Userpic

Theeaa
Traveller
0 comments

Posted 12 years ago

Hey,
I need some help figuring out which country to have as my country of residence. I'm from the UK, but I have been living in Norway for a year. BUT by the time I go interrailing, I will have moved back to England (but only been back for a week or so).
I would guess this means I should use Norway, but I don't know what I could use as proof that I've been living in Norway, as obviously there isn't a visa or anything in my passport..
Help?

Follow this topic
Userpic

Peter
Traveller
9333 comments

replied 12 years ago

Hi.
Officially you have to buy a Norwegian Interrail Pass. As Norway was your country of residence for the past six months or longer. But like you said: you need a kind of proof - and within Europe it is often hard to get, especially as you don't need a visa or something for other European countries.
Now, as you don't have such a proof and you are back in the UK with your UK passport, it should be fine to purchase an UK Interrail Pass.
If the staff in trains will check your Interrail ticket and your passport and they see a Norwegian Interrail pass combined with an UK passport without any proof, they won't understand you and declare your Interrail pass as not valid.
So UK Interrail pass (country of residence is the UK) with your UK passport is the solution.
Keep in mind that you can not travel for free in your country of residence.
It depends on where you live in the UK - there are a lot of low-cost airlines leaving the UK, then simply start your Interrail trip somewhere else in Europe. For example fly to Italy, stay there some days and then start interrailing.
If you are in London, there are cheap buses to Paris for example:
[u]https://rail.cc/en/interrail/london-to-paris[/u]

Rule country of residence: [u]https://rail.cc/en/how-to-interrail[/u]
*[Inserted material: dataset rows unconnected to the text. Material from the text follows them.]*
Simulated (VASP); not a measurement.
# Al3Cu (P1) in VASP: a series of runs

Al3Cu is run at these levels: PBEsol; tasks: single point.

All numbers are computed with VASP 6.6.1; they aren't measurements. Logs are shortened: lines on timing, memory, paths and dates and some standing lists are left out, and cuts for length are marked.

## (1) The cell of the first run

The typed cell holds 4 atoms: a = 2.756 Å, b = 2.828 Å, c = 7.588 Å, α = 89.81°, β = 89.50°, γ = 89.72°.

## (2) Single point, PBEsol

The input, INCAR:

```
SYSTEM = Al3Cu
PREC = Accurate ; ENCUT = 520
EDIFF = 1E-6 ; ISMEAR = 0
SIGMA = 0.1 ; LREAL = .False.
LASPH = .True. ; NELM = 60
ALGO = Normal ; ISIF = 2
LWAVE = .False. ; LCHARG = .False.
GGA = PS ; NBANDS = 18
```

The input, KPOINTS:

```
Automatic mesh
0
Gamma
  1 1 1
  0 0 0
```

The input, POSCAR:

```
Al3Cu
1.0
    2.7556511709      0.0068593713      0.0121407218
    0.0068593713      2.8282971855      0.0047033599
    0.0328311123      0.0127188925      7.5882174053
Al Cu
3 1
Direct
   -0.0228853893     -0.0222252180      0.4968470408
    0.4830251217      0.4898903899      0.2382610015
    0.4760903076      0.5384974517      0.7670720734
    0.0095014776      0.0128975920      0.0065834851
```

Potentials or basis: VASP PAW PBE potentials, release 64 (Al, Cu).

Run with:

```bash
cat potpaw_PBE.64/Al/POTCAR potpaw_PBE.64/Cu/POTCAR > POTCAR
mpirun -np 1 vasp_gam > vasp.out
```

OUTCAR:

And if you like the railcc project, buy your official Interrail pass at our railcc shop. Delivery is free in standard service. :)
[ux]https://rail.shop/interrail[/ux]

Thank you, Peter :)

Userpic

nltrainer
Traveller
1405 comments

replied 12 years ago

[quote]Hey,
II would guess this means I should use Norway, but I don't know what I could use as proof that I've been living in Norway, as obviously there isn't a visa or anything in my passport..
Help?[/quote]
Then you are clearly wrong/illegal-though not much about that will happen. NO is NOT in the EU and IF you overstay the normal tourist-allowed stay of 90 days whithin 180-you NEED to have registered somewhere and thus have proof of you living there.
Problems MAY arise if staff want to check everything and see that as a Brit you state to stay in NO-they have the full right of you to prove that is the case. And can forfeit your precious IR-card and charge you at full fare all the trips you have made that far-showing on your route-describer annex. I do not say it will, but these are the dire consequences that may arise.